In this post from ThousandEyes Connect Santa Clara, we’ll summarize the presentation by Donavan Fritz, Sr. Network Site Reliability Engineer at Netflix.
During his talk, Donavan described how his team tracks IP addresses within the AWS cloud — specifically, how they built a system to quickly figure out where a given IP address is allocated at a given time.
IP Addresses Mean Nothing
At Netflix, Donavan works on the Cloud Network Engineering team, which is responsible for DNS, network architecture inside AWS VPC (Virtual Private Cloud) as well as network triage and telemetry inside the cloud. Uniquely, they are a networking team that has no access to hardware; as Donavan says, “When you think about typical networking teams you generally think routers and switches, but we don’t have that luxury — we operate entirely in the overlay that Amazon provides.”

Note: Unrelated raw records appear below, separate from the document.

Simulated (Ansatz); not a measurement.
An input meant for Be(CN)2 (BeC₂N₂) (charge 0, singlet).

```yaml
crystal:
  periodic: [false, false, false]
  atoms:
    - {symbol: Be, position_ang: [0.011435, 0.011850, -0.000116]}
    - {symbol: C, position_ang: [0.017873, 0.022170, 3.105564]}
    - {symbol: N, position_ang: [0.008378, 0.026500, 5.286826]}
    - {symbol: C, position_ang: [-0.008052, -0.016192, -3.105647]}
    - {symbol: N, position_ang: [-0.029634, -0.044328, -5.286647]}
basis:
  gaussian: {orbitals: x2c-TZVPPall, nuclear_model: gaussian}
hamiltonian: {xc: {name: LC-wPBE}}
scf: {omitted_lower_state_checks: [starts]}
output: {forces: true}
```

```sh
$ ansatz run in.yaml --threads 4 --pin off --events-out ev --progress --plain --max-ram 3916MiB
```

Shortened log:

Donavan then showed a sample of netstat output. The problem with this output is that it’s impossible to tell what the IP addresses represent: “These IPs actually mean nothing to me; and as a member of the cloud networking team, this is a big problem that we need to solve. We should be able to quantify every one of these addresses.” To solve this problem, Donavan first set out to have a very well-defined question to answer, because “what are these IPs?” is not a precise enough question.
No Network Segmentation in the Cloud
To provide context, Donavan then explained their AWS operations: “In typical networks, you have the concept of network segmentation. With a well-defined IP scheme, you can look at an address and recognize that it’s in a particular data center or if it’s a domain controller. In the cloud, we don’t have this kind of segmentation.”
Tokens in a Bucket
Donavan thinks about IP addresses like tokens in a bucket; where the VPC is a bucket of tokens, and resources need tokens to communicate on the network. At any point in time an IP could be an EC2 instance; when that instance is terminated, the IP address goes back to the bucket and is free to be used by something else.
As a result, an IP address can be used by many different applications. In Netflix’s environment, IPs change a lot. Because IPs represent different things at different times, the key question must be revised: “What are these IPs at this time?”
A Well-Defined Question
Donavan then mentioned another issue: VPCs can overlap in IP space, it’s important to quantify this as well. He differentiates overlapping IP networks by putting them into different routing domains.
He also adds more color to the key question: “We also want to define what is ‘what?’ If you tell me that this IP address belongs to an EC2 instance with id i-123, that doesn’t tell me much. I still want to know more detail.” So, the fully refined question is now: “What application has this IP, at this time, in this routing domain?” This is now a very well-defined question with explicit inputs and outputs — it’s a function that a system can be built around.
There’s one last thing to consider. Netflix uses another AWS technology called VPC FlowLogs, which provides tiny records of information like the one below. It provides Layer 3 and Layer 4 data describing communication happening inside Netflix’s VPC. Similar to the problem with the netstat output, this doesn’t have meaning because there’s no indication as to what the IP addresses are. But, this does provide the inputs required to answer our key question: IP addresses, timestamp and routing domain. But because VPC FlowLogs describes every piece of communication across all of Netflix’s accounts, instances and regions, volume is huge. So when Donavan’s team built a system to figure out what each IP was, they needed to take into account the high volume of information.
Due to the high volume of data, Donavan and his team are working on building an IP change stream to answer their key question about identifying IPs.
Donavan describes the process: “We look at both Amazon and internal data sources, poll them at regular intervals, look for things that have been added, deleted or changed, and then place any changes into an event stream. The stream stores every IP address in our environment and at what time it changed.”
“So what does this look like in practice?” Donavan asked. Inputting the IP address, timestamp and routing domain (e.g., “18.104.22.168 @ 1495670748 in inet.0”) yields useful details relevant to the IP address, including the application and placement in the network.
Reaping the Benefits
All of this data is very useful: “This helps us discover what’s happening in our network. If we annotate every FlowLog with this data, we can derive a connectivity map of our network.”